New analysis shows one third fall in number of vulnerable people sleeping rough linked to government initiative

  • New analysis finds the numbers of people sleeping rough is around a third lower than predicted if the government’s Rough Sleeping Initiative had not been in place
  • Over £400 million to help reduce homelessness and rough sleeping, including an additional £54 million next year – a 13% real terms increase in funding
  • Additional funding totalling £10 million to help councils step up support for vulnerable people on the streets during the winter months

New analysis shows that the government’s trailblazing Rough Sleeping Initiative is having a significant impact on reducing the numbers of vulnerable people sleeping rough on the country’s streets. 

The Rough Sleeping Initiative – a cornerstone of the government’s ambitious Rough Sleeping Strategy – has provided £76 million to 246 councils across the country to date, supporting rough sleepers in their area off the streets and into secure accommodation where they can get the help they need to rebuild their lives. 

The report published today (12 September 2019) shows that the Rough Sleeping Initiative has reduced the number of vulnerable people sleeping rough by 32%, compared to the number it would have been had the initiative not been in place.  

The analysis estimates the impact of the initiative from its launch in March 2018 until autumn that year and takes account of a range of factors, including whether councils submitted estimates or counts in the official annual rough sleeping statistics, the weather on the night the data was collected, and local housing and labour market conditions, to zero in on the effects of the initiative. 

Welcoming the evaluation findings, Communities Secretary Rt Hon Robert Jenrick MP said: 

Since becoming Communities Secretary in July, I have been able to see first-hand the outstanding work taking place under the Rough Sleeping Initiative every single day to transform the lives of society’s most vulnerable – and these figures are proof that our strategy to end rough sleeping is working. 

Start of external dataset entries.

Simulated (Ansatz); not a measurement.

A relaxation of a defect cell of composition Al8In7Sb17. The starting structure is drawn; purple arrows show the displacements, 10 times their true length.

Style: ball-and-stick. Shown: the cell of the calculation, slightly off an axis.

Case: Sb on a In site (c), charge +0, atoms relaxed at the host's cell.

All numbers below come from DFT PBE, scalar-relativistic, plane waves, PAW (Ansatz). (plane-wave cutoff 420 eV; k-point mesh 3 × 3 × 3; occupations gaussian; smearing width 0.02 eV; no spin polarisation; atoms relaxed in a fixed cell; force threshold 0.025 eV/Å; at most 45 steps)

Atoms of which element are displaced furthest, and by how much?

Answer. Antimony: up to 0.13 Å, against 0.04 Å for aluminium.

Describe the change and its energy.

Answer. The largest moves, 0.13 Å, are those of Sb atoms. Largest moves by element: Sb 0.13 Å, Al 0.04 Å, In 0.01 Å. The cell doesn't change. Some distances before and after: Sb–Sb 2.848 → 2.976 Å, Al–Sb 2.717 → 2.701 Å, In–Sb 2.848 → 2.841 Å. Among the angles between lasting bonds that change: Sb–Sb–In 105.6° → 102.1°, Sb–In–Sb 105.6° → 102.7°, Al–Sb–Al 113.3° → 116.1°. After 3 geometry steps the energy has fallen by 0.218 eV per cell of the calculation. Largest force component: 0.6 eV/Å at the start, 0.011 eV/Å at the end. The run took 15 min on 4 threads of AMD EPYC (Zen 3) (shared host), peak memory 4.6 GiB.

But we must keep that momentum up, which is why we have committed a record investment to tackling homelessness and rough sleeping in the months ahead – ensuring progress continues to be made and people are given the help they need to turn their lives around. 

Today’s figures come just days after the Chancellor of the Exchequer announced £422 million of funding to tackle homelessness and rough sleeping – up £54 million from £368 million in 2019 to 2020. 

The Communities Secretary and the Chancellor have also announced a further £10 million to boost life-saving support for rough sleepers during the cold winter weather and has called on councils to come forward and bid for the funding now in order to step-up preparations in time for the winter months.  

Last year, funding provided by government during the coldest weather meant thousands of vulnerable rough sleepers spent the night in safe and warm accommodation, rather than on the streets. 

In August last year, the government unveiled its Rough Sleeping Strategy – backed by £100 million – which sets out the next steps towards ending rough sleeping for good.  

This forms part of a wider strategy to tackle all forms of homelessness, including: 

  • investing £1.2 billon to tackle homelessness
  • providing £76 million for the Rough Sleeping Initiative to 246 local authorities – including the 83 areas with the highest number of rough sleepers
  • this year councils are using this investment to create an estimated 2,600 more beds and 750 additional specialist support staff
  • introduced the Homelessness Reduction Act to ensure people at risk of becoming homeless get help more quickly, with councils receiving over £72 million to support them in these duties

The Rough Sleeping Initiative was announced in March 2018. 

The RSI impact evaluation published today assessed the impact of the programme compared to if the initiative had not taken place.

The impact analysis aimed to understand the impact of the Rough Sleeping Initiative on the overall numbers of people sleeping rough by comparing 83 RSI areas to a comparison group of 83 non-RSI areas. 

The evaluation estimates the overall net reduction in rough sleeping as a result of the RSI compared to if the programme had not existed.  

The analysis accounted for a range of factors, including whether councils submitted estimates or counts in the official annual rough sleeping statistics, the weather on the night the data was collected and local housing and labour market conditions, to assess the effects of the programme and ensure the results were unbiased and not the result of other external factors.  

Analysis also shows RSI areas changing their approach to measuring rough sleeping did not account for the fall in rough sleeping seen in these areas. 

The evaluation looks at the first year of funding for the programme, which saw £30 million allocated to the 83 areas of the country with the highest levels of rough sleeping based on the 2017 annual rough sleeping statistics. 

In 2019 to 2020, the government allocated a further £46 million – including £12 million for councils not previously funded – to build on the programme’s work and help even more people off the streets and to move forward with their lives. 

Analysis was independently peer reviewed by Bryson Purdon Social Research, an independent research partnership.  

In order to reach as many rough sleepers as possible, £1 million of the Cold Weather Fund will be available to providers and services that are not commissioned by local authorities. This element of the fund will be administered by Homeless Link, who will ensure interventions are effective in supporting as many people as possible off the streets.